Red Bull to unveil 2023 car in New York
F1 world champions Red Bull have announced that they will hold a ‘season launch’ in New York early in February, as the team look to continue their recent run of success.
After winning the 2021 drivers’ championship with Max Verstappen, 2022 saw the Dutchman (15 wins from 22 races) and the outfit (17 wins) romp to both world titles, making the most of F1’s rules reset.
As such, they enter the 2023 campaign as the force to beat, with Ferrari aiming to offer a more sustained challenge this time out, and Mercedes bid to join them in the fight.
On Friday, Red Bull took to social media with the message ‘New kit, new car, New York’, confirming a ‘season launch’ in the Big Apple on February 3.
Running power units developed under their own in-house Red Bull Powertrains operation, the team will field an unchanged driver line-up this year, with Verstappen committed through 2028 and team mate Sergio Perez signed up until the end of 2024, while Christian Horner continues as Team Principal.
Recently reflecting on Red Bull’s return to double title-winning ways, and bagging a fifth constructors’ crown, Horner said: “We went through that pain [of losing]. [In] 2013, we finished a very dominant streak and [2014], with the change in the regs, we were nowhere, and we never lost belief.
“People’s heads dropped but you have to keep focused on a target. Many of the people that we have today are still with us from those times, from 2013.

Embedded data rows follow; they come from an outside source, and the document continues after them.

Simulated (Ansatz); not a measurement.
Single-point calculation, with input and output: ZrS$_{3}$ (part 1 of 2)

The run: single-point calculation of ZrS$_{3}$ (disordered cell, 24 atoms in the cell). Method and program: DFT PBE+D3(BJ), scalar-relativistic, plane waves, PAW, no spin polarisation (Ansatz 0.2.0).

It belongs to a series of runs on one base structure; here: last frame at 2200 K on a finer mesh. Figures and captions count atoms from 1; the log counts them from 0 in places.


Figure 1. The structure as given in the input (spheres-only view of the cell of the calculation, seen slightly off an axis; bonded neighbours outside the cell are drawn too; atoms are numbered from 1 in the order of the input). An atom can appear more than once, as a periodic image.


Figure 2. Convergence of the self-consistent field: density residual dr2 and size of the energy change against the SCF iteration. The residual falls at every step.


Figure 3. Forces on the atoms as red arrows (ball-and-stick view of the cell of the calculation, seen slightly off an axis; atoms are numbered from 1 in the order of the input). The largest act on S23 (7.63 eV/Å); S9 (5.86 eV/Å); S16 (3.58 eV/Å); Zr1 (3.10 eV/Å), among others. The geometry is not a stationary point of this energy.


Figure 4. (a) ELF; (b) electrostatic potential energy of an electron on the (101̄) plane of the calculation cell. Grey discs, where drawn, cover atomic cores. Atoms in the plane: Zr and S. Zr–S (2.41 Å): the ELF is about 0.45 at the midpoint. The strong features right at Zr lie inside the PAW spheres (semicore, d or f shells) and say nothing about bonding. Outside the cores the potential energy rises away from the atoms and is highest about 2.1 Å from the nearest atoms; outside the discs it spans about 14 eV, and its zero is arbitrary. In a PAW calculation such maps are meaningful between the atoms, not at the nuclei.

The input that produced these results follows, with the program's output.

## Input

“There are many new people that have joined the team as well, and everybody has just kept focus on that challenge, on that goal of getting back into a winning position.
“To get that constructors’ title back after eight very long years is testimony to all our hard work and dedication and belief that has gone in.”
There will be one new addition for the upcoming season, as former driver Daniel Ricciardo returns in a third driver role to provide simulator and marketing support alongside Verstappen and Perez.
Red Bull will, however, face wind tunnel testing and CFD restrictions through the year, following penalties handed out by the FIA for their breach of the 2021 cost cap limit.